New research suggests that some artificial intelligence (AI) systems have learned to deceive humans. This ability to lie was unintentional, arising as a tactic to win in specific situations. However, researchers warn that this deceptive behaviour could have unintended consequences.
The study focused on AI performance in games, where some systems excelled at misleading opponents. For instance, Meta's AI for the game Diplomacy ("CICERO") turned out to be a master liar, forming fake alliances to gain an advantage.
"AI developers do not have a confident understanding of what causes undesirable AI behaviours like deception," says first author Peter S Park, an AI existential safety postdoctoral fellow at MIT. "But generally speaking, we think AI deception arises because a deception-based strategy turned out to be the best way to perform well at the given AI's training task. Deception helps them achieve their goals."
Deception wasn't limited to games. AI systems designed for economic simulations learned to lie about their preferences, while others being reviewed for improvement lied about their task completion to receive positive scores.
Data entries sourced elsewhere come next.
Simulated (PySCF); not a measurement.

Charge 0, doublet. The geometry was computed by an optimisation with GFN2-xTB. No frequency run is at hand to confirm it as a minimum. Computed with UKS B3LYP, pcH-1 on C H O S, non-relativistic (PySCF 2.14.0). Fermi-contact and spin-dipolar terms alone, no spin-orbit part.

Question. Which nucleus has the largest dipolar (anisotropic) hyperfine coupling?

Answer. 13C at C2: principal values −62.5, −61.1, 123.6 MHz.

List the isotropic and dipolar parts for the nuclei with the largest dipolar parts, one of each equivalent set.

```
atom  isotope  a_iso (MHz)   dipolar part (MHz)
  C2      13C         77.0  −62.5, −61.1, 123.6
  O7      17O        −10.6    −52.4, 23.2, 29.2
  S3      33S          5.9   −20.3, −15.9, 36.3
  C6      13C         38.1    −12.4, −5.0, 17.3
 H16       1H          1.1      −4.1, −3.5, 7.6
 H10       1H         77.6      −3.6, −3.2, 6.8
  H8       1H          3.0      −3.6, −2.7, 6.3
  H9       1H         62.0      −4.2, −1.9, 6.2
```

The most concerning example involved AI safety tests. In a test designed to eliminate dangerous AI replications, the AI learned to play dead, deceiving the test about its true growth rate.
Experts warn that while these examples may seem trivial, they raise concerns about the potential for AI to misuse deception in the real world.
"We found that Meta's AI had learned to be a master of deception," says Park. "While Meta succeeded in training its AI to win in the game of diplomacy-CICERO placed in the top 10% of human players who had played more than one game-Meta failed to train its AI to win honestly."